Monday, October 22, 2012

Into a New Land


So it’s funny - I seem to tap into a completely different part of my brain when I type versus when I write by hand.  My handwritten journal is freeform, random thoughts, stream of consciousness.  Mostly though, handwriting seems to let my feelings stream forth, unrestrained by logical thought.  It works well for me letting my real feelings emerge from the subconscious, unfurl onto the paper and then have a chance to recognize, own and accept them.  When I type, it’s a more contemplative, thoughtful writing.  I think, I connect, I communicate with others.  

Last night I was overtaken by grief over the loss of my old life.  It was triggered by missing Athena.  I have a new dog now & she is a sweetheart.  But she’s not Athena.  There will never be another Athena.  Athena was the dog I had dreamt of all of my life.  And after 2 years together, she was able to read my signals with a precision that constantly astonished me.  Nala, the new girl, is still adjusting to me and I to her.  We’ve been together 2 1/2 weeks now.  She’s 9 months old and needs lots of training still.  And sometimes she brings up how much I miss Athena.  
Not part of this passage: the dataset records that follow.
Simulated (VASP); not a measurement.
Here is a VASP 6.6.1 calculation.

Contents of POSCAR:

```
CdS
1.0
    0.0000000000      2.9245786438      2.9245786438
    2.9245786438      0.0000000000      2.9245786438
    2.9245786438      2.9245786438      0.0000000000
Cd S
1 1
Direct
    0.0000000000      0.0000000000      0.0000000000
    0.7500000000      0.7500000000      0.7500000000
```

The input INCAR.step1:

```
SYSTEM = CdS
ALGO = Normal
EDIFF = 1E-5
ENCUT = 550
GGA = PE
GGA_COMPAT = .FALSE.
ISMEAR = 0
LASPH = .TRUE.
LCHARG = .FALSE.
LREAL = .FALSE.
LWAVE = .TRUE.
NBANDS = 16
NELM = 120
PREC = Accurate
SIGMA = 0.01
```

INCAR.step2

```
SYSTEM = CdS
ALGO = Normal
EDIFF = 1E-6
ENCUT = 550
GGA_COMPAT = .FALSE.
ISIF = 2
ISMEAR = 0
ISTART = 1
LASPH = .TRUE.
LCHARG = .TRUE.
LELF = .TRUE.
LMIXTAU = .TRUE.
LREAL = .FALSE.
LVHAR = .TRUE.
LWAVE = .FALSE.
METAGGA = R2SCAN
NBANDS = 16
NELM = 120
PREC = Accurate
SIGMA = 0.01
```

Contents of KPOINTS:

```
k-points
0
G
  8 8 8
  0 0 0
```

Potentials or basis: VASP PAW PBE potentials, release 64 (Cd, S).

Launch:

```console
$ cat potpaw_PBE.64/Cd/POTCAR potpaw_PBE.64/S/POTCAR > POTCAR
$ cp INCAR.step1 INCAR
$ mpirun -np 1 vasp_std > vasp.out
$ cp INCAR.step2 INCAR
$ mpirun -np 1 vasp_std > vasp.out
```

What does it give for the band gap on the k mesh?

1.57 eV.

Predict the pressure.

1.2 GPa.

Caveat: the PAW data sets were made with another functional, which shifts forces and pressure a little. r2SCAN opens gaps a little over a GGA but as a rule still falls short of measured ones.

From there, I just went into how much I missed my old life.  I guess what I really miss was the predicability of it, even when it sucked.  My husband and I were heading for divorce just before he died.  I wanted more from him than he was able to give.  We were in process of trying to let go of our old relationship and see what was left.  So it’s not like my life was terribly “stable”, but between my husband, my father & then my dog dying, I’m just don’t have any illusions of security anymore.  Even when Jim & I were fighting, I knew him, I knew us, there was that familiarity that 16 years together brought, even when it sucked.  So many connections to who I was, severed.  Thank the Universe that I still have most of my friends (oh yeah, I lost a few friends in the midst of the losses), I still have my home, I still have my store.  But on a deep, core relational level, I am adrift.  

I’m in a new relationship.  Didn’t plan it, didn’t look for it, it just happened.  Kinda freaked me out, but after writing 10 pages, the Universe told me to get over my “plans” and go with it.  So I’m trying.  I’m trying to practice new behaviors and learn from the lessons of past relationships.  I’ve spent the past few years moving out of codependency.  Looking back, I was doing it not too gracefully and inflicted a lot of emotional damage on my husband.  So I’m doing my best to do it different.  And I have no fucking clue what I’m doing.....  I’m in a new land with a new man and I’m trying to find my way.  And I don’t have a map!!!!   

So I’m a stranger in a strange land.  I’ve changed so much in the past four months and everything in my life has changed.  I’m little by little emerging from the fog, gaining clarity, but sometimes it’s so damn bright that I can’t see and just stumble around.  

And some days, I just miss the familiarity, even the familiarity that sucked.  I guess that’s part of grief too.